The Dodd-Frank Act (fully known as the Dodd-Frank Wall Street Reform and Consumer Protection Act) is a United States federal law that places regulation of the financial industry in the hands of the government. The legislation, which was enacted in July 2010, created financial regulatory processes to limit risk by enforcing transparency and accountability.
Because the Great Recession of the late 2000s was due in part to low regulation and high reliance on large banks, one of the main goals of the Dodd-Frank Act was to subject banks to more stringent regulation. The Act created the Financial Stability Oversight Council (FSOC) to address persistent issues affecting the financial industry and prevent another recession.
By keeping the banking system under a closer watch, the Act seeks to eliminate the need for future taxpayer-funded bailouts. To both ensure cooperation by financial insiders and fight corruption in the financial industry, the Dodd-Frank Act contains a whistleblowing provision to encourage those with original information about security violations to report them to the government. Whistleblowers receive a financial reward.
Key provisions
Key provisions of the Dodd-Frank Act include:
The Volcker Rule, which is aimed at preventing commercial banks from taking part in speculative activities and proprietary trading for profit. Specifically, it limits banks’ investments in private equity funds and hedge funds.
The Consumer Financial Protection Bureau (CFPB) was established as an independent financial regulator to oversee consumer finance markets, including student loans, credit cards, payday loans and mortgages. The CFPB can supervise certain financial companies, write new rules as well as enforce consumer protection laws via fines and other means.
The SEC Office of Credit Ratings ensures that agencies provide reliable credit ratings of the businesses, municipalities and other entities they evaluate.
The whistleblower program established a mandatory bounty program that enables whistleblowers to receive from 10% to 30% of the proceeds from a litigation settlement. In addition, the program broadened the definition of covered employees to include employees of a company’s affiliates and subsidiaries. It also extended the statute of limitations under which whistleblowers can bring forward claims against their employers from 90 days to 180 days after a violation is discovered
KEY TAKEAWAYS
The Dodd-Frank Wall Street Reform and Consumer Protection Act targeted the sectors of the financial system that were believed to have caused the 2008 financial crisis, including banks, mortgage lenders, and credit rating agencies.
Critics of the law argue that the regulatory burdens it imposes could make United States firms less competitive than their foreign counterparts.

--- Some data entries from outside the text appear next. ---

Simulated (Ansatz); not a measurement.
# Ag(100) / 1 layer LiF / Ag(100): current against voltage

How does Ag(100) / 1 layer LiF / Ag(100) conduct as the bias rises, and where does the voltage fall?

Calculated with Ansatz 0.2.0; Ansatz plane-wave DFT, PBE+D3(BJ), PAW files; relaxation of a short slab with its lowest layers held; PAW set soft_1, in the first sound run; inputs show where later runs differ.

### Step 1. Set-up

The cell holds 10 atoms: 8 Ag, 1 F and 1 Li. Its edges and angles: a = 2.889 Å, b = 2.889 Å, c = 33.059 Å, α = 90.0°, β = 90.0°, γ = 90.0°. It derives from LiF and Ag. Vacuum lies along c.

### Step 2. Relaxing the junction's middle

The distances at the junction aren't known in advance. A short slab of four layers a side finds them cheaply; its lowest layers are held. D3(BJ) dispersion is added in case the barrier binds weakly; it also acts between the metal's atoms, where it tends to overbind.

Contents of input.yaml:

In 2018, Congress passed a new law that rolled back some of Dodd-Frank's restrictions.
Some of the KEY COMPONENTS of Reform and Consumer Protection Act are as follows-
1. Financial stability
2. Consumer financial protection bureau
3. The Volcker rule
4. SEC office of credit ratings
5. Whistleblower program
CRITICISM AND ROLLBACK
Critics of Dodd-Frank argued that limiting the risks financial firms can take also limited the growth potential of these institutions, lowering the overall liquidity of the market. They also said that the added regulations hampered smaller financial institutions and community banks.
As a result, Congress passed a rollback of Dodd-Frank rules for these small banks on May 2, 2018. The Economic Growth, Regulatory Relief, and Consumer Protection Act eased regulations on small and midsize banks. Banks with between $100 billion and $250 billion in assets are no longer in the category of “too big to fail” and thanks to the rollback now face lower levels of scrutiny over their stability and readiness for another downturn. This makes it easier for community lending institutions and smaller banks to operate.
Additionally, these smaller banks no longer have to comply with the Volcker Rule so those with less than $10 billion in assets can again use depositors’ funds for risky investments. Under the rollback, fewer than 10 banks, including Wells Fargo and J.P. Morgan, have to deal with the strictest regulations of the Dodd-Frank Act.